Apr. 07, 2013 @ 10:25 PM

HUNTINGTON -- The math is mind-boggling.

It would take approximately eight years and three months to read the names of the 6 million Jews killed during the Holocaust if you read 2,000 names per day, says Herman Glaser.

Glaser led the reading of somewhere between 3,000 and 4,000 names Sunday at B'Nai Sholom Congregation in Huntington. He started the memorial service, called "Unto Every Person There is a Name," 24 years ago. It now coincides with Yom Hashoah/Holocaust Memorial Day, which has become a tradition among Jewish communities worldwide.

"This is an event in history that we can never forget," Glaser said. "Every year, fewer and fewer people who made it through the Holocaust are alive to tell the stories, so it's up to us to make sure people remember the horrors of it."

Seventy-five to 100 volunteers, including dignitaries such as Mayor Steve Williams and Marshall President Stephen Kopp, read names from 8 a.m. to 4:30 p.m. before the service ended with songs and prayers of remembrance.

To talk about the Holocaust victims collectively is one thing, but to read their names and ages brings an identity to each victim, said Rabbi David Wucher, who retired from the synagogue two years ago.

"It's also important to remember the consequences of bigotry and hatred and what it can lead to if it's not vigorously opposed," Wucher said. "Many of us in the congregation have personal ties as well. It's not just names on a list. It's family."

The memorial service can be a moving experience for many people, regardless of their faith, Glaser said. He noted that other churches in the community now attend the service.

Roger and Nancy Lyons, who attend Prince of Peace Freewill Baptist Church, each read names for a few minutes during the service.

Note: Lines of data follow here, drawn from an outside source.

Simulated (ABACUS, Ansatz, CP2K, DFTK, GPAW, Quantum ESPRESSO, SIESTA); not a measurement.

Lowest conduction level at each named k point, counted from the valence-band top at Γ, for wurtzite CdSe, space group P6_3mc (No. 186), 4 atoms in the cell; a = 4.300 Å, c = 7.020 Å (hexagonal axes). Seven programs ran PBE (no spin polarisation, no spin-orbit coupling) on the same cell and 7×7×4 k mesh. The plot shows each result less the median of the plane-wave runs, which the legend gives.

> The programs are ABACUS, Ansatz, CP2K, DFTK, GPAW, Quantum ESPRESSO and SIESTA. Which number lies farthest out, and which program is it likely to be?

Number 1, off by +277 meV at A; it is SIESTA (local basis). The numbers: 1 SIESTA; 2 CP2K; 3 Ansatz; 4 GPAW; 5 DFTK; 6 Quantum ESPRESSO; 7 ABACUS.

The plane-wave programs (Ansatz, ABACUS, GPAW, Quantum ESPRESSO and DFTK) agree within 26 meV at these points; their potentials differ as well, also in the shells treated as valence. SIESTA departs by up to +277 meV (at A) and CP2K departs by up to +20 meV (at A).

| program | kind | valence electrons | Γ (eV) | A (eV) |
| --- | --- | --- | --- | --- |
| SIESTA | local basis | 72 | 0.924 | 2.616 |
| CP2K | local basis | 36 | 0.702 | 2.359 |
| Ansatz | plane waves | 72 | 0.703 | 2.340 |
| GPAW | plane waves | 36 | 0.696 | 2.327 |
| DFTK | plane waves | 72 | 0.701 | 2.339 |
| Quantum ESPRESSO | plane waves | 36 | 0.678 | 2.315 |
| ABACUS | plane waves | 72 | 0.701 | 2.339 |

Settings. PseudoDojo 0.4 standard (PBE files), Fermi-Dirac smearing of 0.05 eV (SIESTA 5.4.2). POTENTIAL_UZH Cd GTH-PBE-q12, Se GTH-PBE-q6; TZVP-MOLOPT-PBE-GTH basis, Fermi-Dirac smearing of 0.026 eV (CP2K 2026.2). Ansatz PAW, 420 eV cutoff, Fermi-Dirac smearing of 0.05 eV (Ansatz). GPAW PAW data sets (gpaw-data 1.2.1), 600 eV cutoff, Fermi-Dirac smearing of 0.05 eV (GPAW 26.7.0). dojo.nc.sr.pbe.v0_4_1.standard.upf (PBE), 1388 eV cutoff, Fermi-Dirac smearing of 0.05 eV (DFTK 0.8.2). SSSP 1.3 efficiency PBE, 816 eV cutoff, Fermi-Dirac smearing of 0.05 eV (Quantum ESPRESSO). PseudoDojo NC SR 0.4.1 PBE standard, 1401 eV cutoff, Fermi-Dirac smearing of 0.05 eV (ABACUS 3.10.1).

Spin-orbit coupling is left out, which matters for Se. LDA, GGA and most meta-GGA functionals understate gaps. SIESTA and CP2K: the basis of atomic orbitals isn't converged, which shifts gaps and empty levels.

"The hardest part for me is the young names," Roger Lyons said as he wiped away tears. "I read the name of a 1-year-old child. I don't know how anyone cannot be touched by that."

B'Nai Sholom also encourages its younger members to attend the service to understand the gravity of the Holocaust, Glaser said. Members of the congregation's Sunday School read some of the names for two hours.

"They're the ones we have to reach out to to make sure this is never forgotten," he said.